Path: utzoo!mnetor!tmsoft!torsqnt!news-server.csri.toronto.edu!clyde.concordia.ca!thunder.mcrcim.mcgill.edu!snorkelwacker.mit.edu!usc!wuarchive!uunet!mcsun!ukc!slxsys!jclark!jjc
From: jjc@jclark.UUCP (James Clark)
Newsgroups: comp.text
Subject: Re: International (8 bit clean) troff proposal
Summary: groff does it already
Message-ID: <JJC.90Dec31140544@jclark.jclark.UUCP>
Date: 31 Dec 90 14:05:44 GMT
References: <1990Dec27.155046.14520@cbnewsl.att.com>
Sender: jjc@jclark.uucp (James Clark)
Organization: None, London, England
Lines: 72
In-Reply-To: npn@cbnewsl.att.com's message of 27 Dec 90 15:50:46 GMT

In article <1990Dec27.155046.14520@cbnewsl.att.com> npn@cbnewsl.att.com (nils-peter.nelson) writes:

   The consensus appears to be:
   1. Allow all DWB components to read 8-bit characters as defined
   by ISO 8859-1, a.k.a Latin-1.  The editing and preparation of
   such documents is the province of 8-bit terminals, 8-bit editors,
   and not our concern.  This requires that we remove all &177's.

groff already does this.

   2. Default behavior for troff should be "8-bit in, 8-bit out".
   The postprocessors will be rewritten to take this into account.

groff already does this.

   In addition, we should allow a "-7b" option to force troff
   output to be in the ASCII (ISO 646, 7 bit) subset.  This would permit
   mailing of ditroff output to the part of North America that
   hasn't caught on to ISO 8859.

I'm unconvinced by this.  What's wrong with using uuencode?  In any
case, if you want to send a document to somebody, it would seem to me
to be better to send either the ditroff input file or the
postprocessor output (since the ditroff output is tailored to a
particular device anyway).

   3. Recognize two-character 7-bit escapes so that people who
   don't have 8-bit terminals can still create documents with
   the extra characters,  [KSA] have proposed a reasonable standard
   convention which could serve as both input and output for troff.
   (e.g., \(oa for 'aring') but there are other proposals we
   will look at as well.

groff already does this.  It uses the two-character names described in
[KSA].  It would be a pity if DWB adopted an incompatible scheme.

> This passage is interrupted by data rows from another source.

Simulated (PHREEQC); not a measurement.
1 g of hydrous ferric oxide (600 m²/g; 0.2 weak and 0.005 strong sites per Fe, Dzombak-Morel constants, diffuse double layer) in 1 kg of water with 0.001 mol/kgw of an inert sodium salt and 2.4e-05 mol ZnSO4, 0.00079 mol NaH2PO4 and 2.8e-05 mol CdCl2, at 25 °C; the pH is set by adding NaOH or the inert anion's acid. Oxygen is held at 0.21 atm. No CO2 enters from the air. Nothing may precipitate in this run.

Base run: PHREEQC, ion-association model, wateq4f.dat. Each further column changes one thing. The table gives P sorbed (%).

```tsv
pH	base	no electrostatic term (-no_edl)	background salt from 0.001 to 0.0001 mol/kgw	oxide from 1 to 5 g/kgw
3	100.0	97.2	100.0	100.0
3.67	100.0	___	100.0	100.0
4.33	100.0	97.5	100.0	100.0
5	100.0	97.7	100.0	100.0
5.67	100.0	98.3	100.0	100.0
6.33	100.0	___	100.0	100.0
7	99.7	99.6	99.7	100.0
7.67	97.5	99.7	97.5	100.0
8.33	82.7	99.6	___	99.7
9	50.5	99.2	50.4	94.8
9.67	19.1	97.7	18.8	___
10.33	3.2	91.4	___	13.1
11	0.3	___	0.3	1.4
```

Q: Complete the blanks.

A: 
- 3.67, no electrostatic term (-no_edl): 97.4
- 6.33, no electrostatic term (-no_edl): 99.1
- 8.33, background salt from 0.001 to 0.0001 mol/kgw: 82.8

   4. Reserve \C'string' and \N'number' for the truly odd characters
   that don't have a more convenient representation.

groff takes this approach.

   5. Hyphenation may present insurmountable problems; we'll see
   if anyone else (e.g. Knuth) has solved them.  Worst case,
   however, is that we'll hyphenate badly, and you'll have to
   turn it off.

I believe groff has a good solution to the hyphenation problem.
Hyphenation works in terms of hyphenation codes. Initially, the
letters `a' to `z' have `a' to `z' as their hyphenation codes, and `A'
to `Z' have `a' to `z'. There's a request that allows you to specify
the hyphenation code for any normal or special character; for example,

  .hcode \(^a a

would give `\(^a' (the name for `a' with a circumflex accent) a
hyphenation code of `a'.  Groff uses the same hyphenation algorithm
that TeX does (invented by Frank Liang): the hyphenation process is
controlled by a set of hyphenation patterns; letters in the patterns
are interpreted as hyphenation codes.  By supplying an appropriate
file of patterns and set of `hcode' requests, it should be possible to
make groff correctly hyphenate languages other than English.

   We will probably package this as DWB 3.2, which will be an
   "incremental" upgrade to DWB 3.1 (this means a minor fee for
   those who are DWB 3.1 licensees). Some of the work has already
   been completed, so the package should be ready around May 1991.

These features are in the currently released version of groff (0.6).

James Clark
jjc@jclark.uucp
jjc@ai.mit.edu